Seasoned Advice Asked on February 6, 2021
I used a manual butter churn for the first time and made delicious butter. Yay! And it left behind something that resembles milk… It’s lighter than the heavy cream that was churned into butter. It had warmed a bit during the churning process so I stuck it in the fridge. Can I use this for anything? Is it basically milk?
Technically, this is "buttermilk" - the milk left over from churning butter.
Of course, this is sweet buttermilk, so it won't really work for most recipes calling for buttermilk (they assume the cultured version, which is acidic, and has that purpose in recipes).
For sweet buttermilk, you can just drink it. You can use it in cooking, much like milk - perhaps closer to skimmed milk, since much of the fat (butter) has been removed. You could maybe make cheese with it, if you want, though it will be a lower fat cheese.

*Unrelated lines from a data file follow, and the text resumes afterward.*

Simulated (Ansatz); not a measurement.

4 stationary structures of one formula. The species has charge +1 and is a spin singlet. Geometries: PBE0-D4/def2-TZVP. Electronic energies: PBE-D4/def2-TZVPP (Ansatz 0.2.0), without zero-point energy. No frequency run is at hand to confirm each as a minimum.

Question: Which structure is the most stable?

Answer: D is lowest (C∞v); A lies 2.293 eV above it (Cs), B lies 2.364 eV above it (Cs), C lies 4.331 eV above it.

You can take your chances making cultured buttermilk the old fashioned way (leave it until it's "soured"), if you don't mind the risk. You can culture your own buttermilk - I've had success taking regular store bought buttermilk, and adding a glug of that to milk to culture it (or pouring milk into the freshly emptied bottle and letting it sit), or else you can find the actual culture used (look for places with cheesemaking cultures as a starting point and refine your search from there). The last may only be worthwhile if you're planning to make buttermilk regularly, otherwise it's a lot of effort for a one-time product.